Gainesway's Graves among the intrepid traders hoping for Saratoga success
Michele MacDonald gets the lowdown on some bold pinhooks
Pinhooking foals to be resold in the spotlight of the Fasig-Tipton Saratoga Selected Yearling Sale takes sizeable measures of money, skill and luck.
Despite the considerable challenges, however, there seems to be no shortage of people willing to play this high-risk yet potentially high-reward game, and approximately 25 per cent or so of the typical Saratoga catalogue consists of pinhooks, with this year being no exception.
View the Saratoga Yearling Sale catalogue
“One thing people like about Saratoga is that it has been a very successful sale for pinhookers,” observes Fasig-Tipton vice president of sales Bayne Welker jnr. “You can see people who are out there buying weanlings, who had good luck [selling previous weanling buys at Saratoga].
It’s given them confidence over the years that they can pay [for top weanlings] and they can come back and be rewarded in the marketplace.”
Based on 2017 results, one of the best to emerge at pinhooking for the Saratoga sale is Brian Graves, director of public sales for Gainesway, last year’s leading Saratoga consignor.
In 2016 Graves bought three weanlings for a total of $985,000 on behalf of investors he describes as primarily friends, family or colleagues. They were resold as Saratoga yearlings for a combined $2 million.
“I just focus on the physicals,” Graves says of his strategy. “I try to buy weanlings by stallions who are emerging and can get hotter. For instance, I bought a Quality Road colt last November who we brought here to sell and, clearly, he’s emerging as one of the top stallions.
“If you have a really good physical by a top stallion or an emerging stallion, you can see a horse appreciate in value. I don’t think you have to have the most on the dam’s side or the most female family,” he adds. “If they are by a good emerging stallion and have a top physical, I think they can really appreciate in value.
"I also try to buy horses who are racehorses at the end of the day. When you can actually accomplish that, I think people then have faith and that can help your horses sell better, too.”
Graves often buys pinhooking prospects under the names Blue Sky Stables or Clear Ridge Stables. One of the Blue Sky purchases that has been consigned by Gainesway to the Saratoga selected sale is hip 26, a chestnut filly from the first crop of Triple Crown winner American Pharoah out of multiple Grade 1 winner Life At Ten, by Malibu Moon.
The filly cost $500,000 as a weanling at the Keeneland November sale but Graves says she has just improved since then.
“I think she’s a star," he says. "She’s just a beautiful filly, really leggy - just a picture of balance - and she’s a big-walking filly, really athletic. She’s done nothing but improve the whole time we’ve had her.
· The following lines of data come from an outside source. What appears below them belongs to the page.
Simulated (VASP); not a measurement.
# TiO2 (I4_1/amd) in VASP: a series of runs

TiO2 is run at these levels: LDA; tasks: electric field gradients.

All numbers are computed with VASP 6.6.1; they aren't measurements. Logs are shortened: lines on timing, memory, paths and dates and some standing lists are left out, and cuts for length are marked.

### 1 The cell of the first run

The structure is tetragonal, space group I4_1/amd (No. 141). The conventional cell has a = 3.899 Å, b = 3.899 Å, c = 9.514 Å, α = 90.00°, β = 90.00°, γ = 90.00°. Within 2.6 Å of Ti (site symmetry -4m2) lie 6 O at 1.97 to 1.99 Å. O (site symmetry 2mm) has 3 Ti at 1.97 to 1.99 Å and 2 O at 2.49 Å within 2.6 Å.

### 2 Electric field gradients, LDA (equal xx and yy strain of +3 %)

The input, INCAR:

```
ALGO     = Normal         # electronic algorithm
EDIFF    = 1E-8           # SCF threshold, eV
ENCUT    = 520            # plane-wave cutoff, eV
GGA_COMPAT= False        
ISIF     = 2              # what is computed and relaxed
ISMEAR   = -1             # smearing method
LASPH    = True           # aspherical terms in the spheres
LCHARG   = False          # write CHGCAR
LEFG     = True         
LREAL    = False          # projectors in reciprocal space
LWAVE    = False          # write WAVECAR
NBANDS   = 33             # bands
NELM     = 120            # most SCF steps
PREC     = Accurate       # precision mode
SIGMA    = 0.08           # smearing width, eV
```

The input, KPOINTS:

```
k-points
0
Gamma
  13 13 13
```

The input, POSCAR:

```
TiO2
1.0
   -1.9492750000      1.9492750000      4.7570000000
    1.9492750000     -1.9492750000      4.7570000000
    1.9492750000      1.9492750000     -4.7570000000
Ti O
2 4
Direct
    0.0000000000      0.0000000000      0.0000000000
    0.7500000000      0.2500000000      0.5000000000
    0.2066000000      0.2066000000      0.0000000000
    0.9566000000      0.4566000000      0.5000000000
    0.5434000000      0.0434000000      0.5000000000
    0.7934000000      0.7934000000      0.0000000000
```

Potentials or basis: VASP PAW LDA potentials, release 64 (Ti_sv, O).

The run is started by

“I can just see her being a Graded stakes filly. She’s a very good representative of the Triple Crown winner and she’s out of a Grade 1 winner so we’re thinking she could do really well.”
Bred by Frank Stronach’s Adena Springs, the filly is from the female family of Tapit, Rubiano and Relaunch.
The Quality Road colt, produced by a half-sister to stakes winner Frolic’s Revenge and consigned to the Saratoga sale as hip 212, was a $330,000 weanling acquisition.
Another Blue Sky weanling, hip 158, a Medaglia D’Oro colt out of a sister to Grade 1 winner and sire Archarcharch, cost $350,000.
“He’s a beautiful mover, probably the best walking horse we have here - very athletic. He could be anything,” says Graves of the Medaglia D'Oro colt. “We’ve got a handful of other pinhooks here that are all nice - that’s why I brought them here because they turned out nice.
“I like to bring the best of what we have to offer here, probably for family reasons,” he adds, referring to the long tenure of his late father, Bill Graves, with Fasig-Tipton. “I’m excited to see how it turns out. We have a really good group this year; whether we turn out to be the leading consignor again or not, I don’t know, but I’m proud of the horses we have.”
The Gainesway pinhooking effort has evolved over the years but still encourages involvement of the team at the farm.
“[Gainesway President] Antony Beck started funding me in these ventures a long time ago, and over time we’ve just been able to grow it," says Graves. "It’s mostly just family and friends, not a big syndicate.
“People on the farm are invited to participate because I think that it’s important from an incentive standpoint for the people who are working with the horses to do the best they can, and I think people do the best they can when they are vested.
"A lot of the people on the farm, including grooms and my assistant, own pieces of the horses as well.”
Gainesway is far from the only enterprise to try to pinhook at the Saratoga sale. The Taylor Made Farm-affiliated Bloodstock Investments also has a handful of yearlings consigned to the Saratoga sale that are pinhooks.
“I really like this sale,” says Katie Taylor, who oversees Bloodstock Investments. “Horse-wise, a clean vet report here is very important, along with horses that can walk well and have a good mind. We brought seven up here and everything we brought is very tolerant and easy-going.”
Taylor says she likes to focus on weanlings with good size and big strides when selecting pinhooking prospects.
“A horse that has a naturally good walk with a big over-stride can overcome a lot of things,” she says. “We had [eventual Grade 1-placed multiple stakes winner] Flameaway up here two years ago for our package. When we brought him up here he had this big, kind of plain head, but as soon as he started moving, no one even noticed.”
This year’s Bloodstock Investments Saratoga pinhooks, all consigned through Taylor Made, include yearlings by Uncle Mo, More Than Ready, Will Take Charge, Lea and First Samurai.
Hip 33, an Uncle Mo colt from the family of Broodmare of the Year Weekend Surprise, cost $275,000 at the Keeneland November sale.
Top-notch conformation is perhaps the most important ingredient in trying to pinhook at Saratoga, Welker says.
“If you’re going to come here and be successful, you need an outstanding physical,” he says. “We’ll be a little bit forgiving at times on sires, we’ll be a little forgiving on female family, but what we do strive to do is put an outstanding physical in our book.
"When you do that, in most cases -if something didn’t get in the way, vetting or otherwise - people have been rewarded, so they’re continuing to use this as a place to sell expensive babies.”